Re: Equivalence Classes when using IN

Kim Rose Carlsen <krc@xxxxxxxx> · Tue, 10 Oct 2017 06:48:09 +0000

> You would benefit from adding the age column to view_customer, or at

> least consider having some view which contains all the columns you'll

> ever need from those tables and if you need special views with only a

> subset of columns due to some software doing "select * from

> viewname;", then you could just create some. Joining to the same table

> again seems like a bit of a waste of effort for the planner and

> executor.  

I would argue that the anti pattern would be the software that

insist on using "select * from viewname;" from a view that has

calculated columns that you do not care for. I recommend

introducing both lightweight views and heavyweight views, so you

can join up probably for what you need.

My example is fabricated trying to simplify things, but I seem to

create more confusion than clarity in my example. My point was

only to see if anything could be added to the fabricated

execution path. I agree that the listed example does not make

sense. So I will try and give some more context to real use

cases.

Imagine an invoice entity where you have one relation for invoice

base data and a relation for invoice_line. The invoice has some

invoice_id, customer_id, due_date, paid_date and invoice_line

contains each line with a invoice_id, display_name, amount. A

view (view_invoice_with_amount) where you calculate the total.

so a query could be 

SELECT c.customer_id, 

       i.invoice_amount_total

  FROM view_customer c

  JOIN view_invoice_with_amount i

    ON c.customer_id = i.customer_id

 WHERE c.first_name = 'John';

If you ever need to filter by invoice_amount_total, it might be

necesary denormalize the relations and cache the amount in the

invoice table.

> I'd assume customer_id is the PRIMARY KEY of customer and

> is unique.

This is a continuation of the previous example, maybe I should have 

included it all to make it more clear. But customer_id is declared

as a primary key.

> It's not all that clear what your view is doing here. Confusingly

> there's a Sort in the plan, yet nothing in the query asked for that,

> so I guess that the view must have an ORDER BY. If you get rid of that

> the planner would likely use an index on product (customer_id) to

> parameterise the nested loop, at least, it likely would, if you have

> one.

The view is defined in the original post. What I was trying to illustrate

was a DISTINCT ON clause to prioritize multiple products pr customer

to a somewhat "main" product for the customer. The ORDER BY on product_id

would in this case then map the first product a customer gets to its 

"main" product. It could also be the most valuable product or newest ordered

active product etc. It is just some way of mapping one to many relation to a

one to one. Again the example is simplified and fabricated and maybe looses

its power to explain its intents.

> It's pretty bad practice to have ORDER BY in views. I kinda wish we

> didn't even allow it, but that ship sailed many years ago...
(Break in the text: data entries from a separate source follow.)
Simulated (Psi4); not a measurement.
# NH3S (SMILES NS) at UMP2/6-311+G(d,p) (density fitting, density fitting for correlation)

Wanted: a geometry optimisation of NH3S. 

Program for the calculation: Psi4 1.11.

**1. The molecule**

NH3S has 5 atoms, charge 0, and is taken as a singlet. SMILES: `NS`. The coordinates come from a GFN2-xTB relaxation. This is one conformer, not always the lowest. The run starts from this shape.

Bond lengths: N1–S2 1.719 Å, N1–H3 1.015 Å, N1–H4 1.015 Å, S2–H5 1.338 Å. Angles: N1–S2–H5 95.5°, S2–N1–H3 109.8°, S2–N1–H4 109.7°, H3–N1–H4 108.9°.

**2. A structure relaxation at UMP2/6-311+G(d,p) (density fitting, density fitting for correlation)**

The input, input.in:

It is required by DISTINCT ON and as soon as you go into

reporting, datawarehouse then it gets difficult to avoid these

along with group by. Instead of writing each query from the

ground up you get a huge benefit by factorizing each query into

meaningful entities that can stand alone and make sense by

themself, and from these build up the query to answer your

questions. That way you gain lots of re-use of code and

definition doesn't change between queries. The down side is it

leaves alot of work to the planner. It's a trade off between

optimization, readability and simplicity.

I hope I make more sense now.

- Kim